Thousands of Russians gathered on Saturday 2 February to mark the 70th anniversary of their victory over the Germans in the pivotal Battle of Stalingrad, in which an estimated one million people died.
About 200 veterans of the brutal sixth-month battle, most of them now in their nineties, were joined by Russian president Vladimir Putin, military leaders from Russia's allies Britain and the USA, as well as a handful of German veterans, for the commemorations.
A military parade through the centre of the town featured Soviet T-34 tanks and soldiers wearing 1940s Red Army uniforms.
The city's council recently voted for the town's name to revert from Volgograd, which it was renamed in the 1960s, back to Stalingrad for the commemoration
A special bus bearing Stalin's image will run in the city until Victory Day on 9 May; similar buses have been running in St Petersburg.
The German Sixth Army began their attack on the strategically vital south-western city in August 1942, aiming to encircle the Soviets, crush resistance, and take control of the oilfields to the south, strangling the Red Army's fuel supply.
The Germans also believed that taking the city, which had been named after the Soviet Union's communist leader, would serve as a crucial symbolic victory.

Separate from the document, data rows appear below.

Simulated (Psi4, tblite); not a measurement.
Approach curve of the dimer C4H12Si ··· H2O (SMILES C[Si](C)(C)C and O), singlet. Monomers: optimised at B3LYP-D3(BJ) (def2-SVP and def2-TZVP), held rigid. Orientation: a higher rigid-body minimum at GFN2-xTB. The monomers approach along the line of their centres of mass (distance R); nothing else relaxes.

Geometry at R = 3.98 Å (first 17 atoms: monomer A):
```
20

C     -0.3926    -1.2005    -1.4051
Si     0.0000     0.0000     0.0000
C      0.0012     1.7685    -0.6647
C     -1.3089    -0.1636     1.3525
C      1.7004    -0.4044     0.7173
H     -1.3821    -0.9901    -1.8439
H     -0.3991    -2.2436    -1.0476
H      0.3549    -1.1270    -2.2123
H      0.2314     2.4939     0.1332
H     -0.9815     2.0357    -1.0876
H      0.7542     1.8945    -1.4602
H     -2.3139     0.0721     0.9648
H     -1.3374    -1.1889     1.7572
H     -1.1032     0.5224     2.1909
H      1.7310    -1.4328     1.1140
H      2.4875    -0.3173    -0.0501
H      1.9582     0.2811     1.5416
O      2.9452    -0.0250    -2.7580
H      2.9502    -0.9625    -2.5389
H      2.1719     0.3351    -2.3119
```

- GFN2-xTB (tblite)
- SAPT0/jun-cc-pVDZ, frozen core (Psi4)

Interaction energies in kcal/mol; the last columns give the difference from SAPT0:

However, the Soviet Red Army fought ferociously to defend the city, and with most of the town reduced to smoking rubble, the battle became one of the bloodiest in modern history.
In 1943, the remnants of the Sixth Army, encircled by resurgent Soviet soldiers, surrendered and were taken into captivity. Most did not survive.
It is regarded as a turning point in the war, with many of the victors of Stalingrad then turning the tables and pushing deep into Nazi-dominated Europe, eventually defeating the Nazis and taking Berlin in 1945.
President Putin led commemorations with a stirring address to veterans, calling the battle "one of the greatest examples of world heroism".
"We are proud, Russia is proud of the defenders of Stalingrad," he said. "The Red Army lived and fought in that hell."
Some chose to emphasise the victory as one for the Russian people, not for Stalin, the Soviet leader whose military bungling some historians believe cost thousands of lives and who is now widely regarded as one of history's most brutal dictators.
Georgy Poltavchenko, governor of St Petersburg, said "victory was not achieved thanks to the 'military genius' of Stalin... but thanks to the heroic resistance of our people".